Anchorage, Alaska had never recorded a 90-degree day until the Fourth of July, when the city shattered its previous record high of 85 degrees, The New York Times reports.
The city was forced to call off its Fourth of July fireworks display amid wildfire concerns as temperatures reached unprecedented levels. Officials say the previously unheard-of 90-degree temperatures may last several days.
The heat wave has been blamed on climate change, which has disrupted temperature trends throughout Alaska and caused massive amounts of ice to disappear from the Bering Sea.
“This is unprecedented,” Anchorage Mayor Ethan Berkowitz told The Times. “I tease people that Anchorage is the coolest city in the country — and climatically that is true — but right now we are seeing record heat.”
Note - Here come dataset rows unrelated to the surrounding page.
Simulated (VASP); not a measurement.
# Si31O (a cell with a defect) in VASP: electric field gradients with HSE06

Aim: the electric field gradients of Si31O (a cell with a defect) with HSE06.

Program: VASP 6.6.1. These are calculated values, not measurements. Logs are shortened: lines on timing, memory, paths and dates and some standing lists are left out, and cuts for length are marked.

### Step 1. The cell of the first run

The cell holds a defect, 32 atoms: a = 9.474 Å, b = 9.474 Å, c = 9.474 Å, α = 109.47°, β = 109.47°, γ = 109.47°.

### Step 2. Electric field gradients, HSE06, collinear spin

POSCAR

Temperatures throughout Alaska 20 degrees above normal:
This has been a hot year for Alaska. The state had its warmest March on record, seeing temperatures as much as 20 degrees about their normal rate in some locations. The state also had its second-warmest June on record.
Anchorage alone has had 34 consecutive days of above-average temperatures and Kotzebue, in northwestern Alaska, has seen 105 consecutive days of above-average temperatures.
Alaska is the fastest-warming state in the country, according to the National Climate Assessment, as springtime temperatures averaged two to five degrees higher than those 50 years ago.
“One of the more dramatic changes in the state is the retreat of ice on the Bering and Chukchi Seas, which this year disappeared weeks earlier than normal in some areas,” The Times reported. “Ice reflects sunlight more than open water, which can absorb it and contribute to warmer air temperature above the surface. Surface temperatures on the seas are about four degrees above normal, while some areas are departing the norm by 10 degrees.”
“For sea surface temperatures, that’s just astronomical,” Rick Thoman, a climate specialist at the Alaska Center for Climate Assessment and Policy, told the outlet.
June was the hottest month ever recorded on the planet:
June was the hottest month ever recorded, according to European forecasters. Temperatures throughout Europe spikes by as much as 18 degrees above normal and temperatures in France hit 115 degrees, the hottest temperature ever recorded in the country.
“A preliminary analysis of the heat wave in France found that climate change had made it at least five times more likely than a heat wave would have been otherwise,” The New York Times reported.